Runbook — Adding a service to the catalog¶
Owner : cvntrade-ops
Status : production
Story : CVN-N012-EA-S02 (wp#96)
Linked module : console-next/lib/catalog/
This runbook covers the day-2 operation of adding (or updating) a service entry in the IDP catalog. Catalog content is read-only at runtime — every change goes through a git PR, which is itself the audit trail per ADR-78 stub invariant I7 (formal documentation/adr/0078-...md lands as a follow-up PR per CVN-N012-EA-S04).
1. Add a new service¶
1.1 Create the YAML file¶
Create documentation/catalog/<service-name>.yaml (one file per service, kebab-case name, must match metadata.name inside the file).
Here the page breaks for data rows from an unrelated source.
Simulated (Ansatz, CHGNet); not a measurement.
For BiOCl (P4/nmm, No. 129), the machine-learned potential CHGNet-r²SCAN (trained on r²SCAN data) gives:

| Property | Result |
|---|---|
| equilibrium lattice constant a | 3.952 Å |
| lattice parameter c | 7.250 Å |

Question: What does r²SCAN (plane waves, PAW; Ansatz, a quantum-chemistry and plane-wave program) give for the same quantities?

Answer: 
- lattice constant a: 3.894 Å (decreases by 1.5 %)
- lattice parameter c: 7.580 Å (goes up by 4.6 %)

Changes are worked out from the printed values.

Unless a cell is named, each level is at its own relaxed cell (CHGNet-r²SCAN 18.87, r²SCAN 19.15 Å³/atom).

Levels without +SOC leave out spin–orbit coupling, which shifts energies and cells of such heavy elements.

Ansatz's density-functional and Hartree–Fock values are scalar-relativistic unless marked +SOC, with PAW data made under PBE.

Template — copy and adjust :
apiVersion: backstage.io/v1alpha1
kind: Component
metadata:
name: <service-name>
description: >-
Short paragraph (one or two sentences). What does this service do, where
does it run, who depends on it.
tags:
- <free-form keyword>
- production
links:
- url: https://<service>.cvntrade.eu
title: <service> UI
- url: https://grafana.cvntrade.eu/d/<dashboard-uid>
title: Grafana — <service>
spec:
type: service # service | library | website | documentation
owner: cvntrade-ops # OIDC group claim (see lib/catalog/owners.ts)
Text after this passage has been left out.